Over the past three decades, local governments in Nevada have recognized that extensive use of onerous zoning and other restrictions have had the unintended consequence of discouraging private developers from investing in downtown areas. To overcome these government-imposed obstacles, local governments have established redevelopment agencies with the charge of revitalizing urban areas. Redevelopment agencies attempt to lure private investment back into city centers by offering taxpayer-funded incentives through a method known as tax-increment financing.

Tax-increment financing systematically channels tax dollars away from school districts, police departments and fire departments, for example, and into redevelopment agencies. Redevelopment agencies use those tax dollars to make payments on bonds that have been issued in order to construct elaborate public facilities or to provide financial incentives for private developers to invest in city centers.

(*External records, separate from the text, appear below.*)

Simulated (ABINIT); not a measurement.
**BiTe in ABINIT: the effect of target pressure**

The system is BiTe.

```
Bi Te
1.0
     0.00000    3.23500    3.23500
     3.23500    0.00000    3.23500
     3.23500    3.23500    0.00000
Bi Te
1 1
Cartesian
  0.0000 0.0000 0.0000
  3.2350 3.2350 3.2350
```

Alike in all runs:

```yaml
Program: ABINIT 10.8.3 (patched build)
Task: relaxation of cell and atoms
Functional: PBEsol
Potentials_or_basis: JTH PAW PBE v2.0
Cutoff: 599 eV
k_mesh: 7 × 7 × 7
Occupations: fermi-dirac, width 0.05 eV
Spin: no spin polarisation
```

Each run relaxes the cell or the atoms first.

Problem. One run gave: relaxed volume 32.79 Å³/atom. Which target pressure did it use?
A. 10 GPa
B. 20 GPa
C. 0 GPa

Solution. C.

This approach has incurred a new and potentially worse set of unintended consequences. It exposes taxpayers within redevelopment zones, who are often low-income families, to burdensome amounts of debt in order to subsidize large-scale developers. It further creates opportunities for corruption by making public officials responsible for taxpayer funds that are explicitly designated for disbursement to private developers. Moreover, redevelopment agencies in Nevada are designed to endow local officials with powers that are not legally vested in them by the voting public and can insulate the actions of local officials from public scrutiny.

These impacts are particularly egregious given the fact that they are completely unnecessary for the purpose of encouraging investment in city centers. City officials in Anaheim, Calif., have recently demonstrated that redevelopment can be accomplished much more effectively and without adverse consequences simply by easing the barriers which have impeded development in the first place.

State lawmakers owe it to their tax-paying constituents to review the laws governing redevelopment in Nevada and determine where Anaheim-style reforms can be made.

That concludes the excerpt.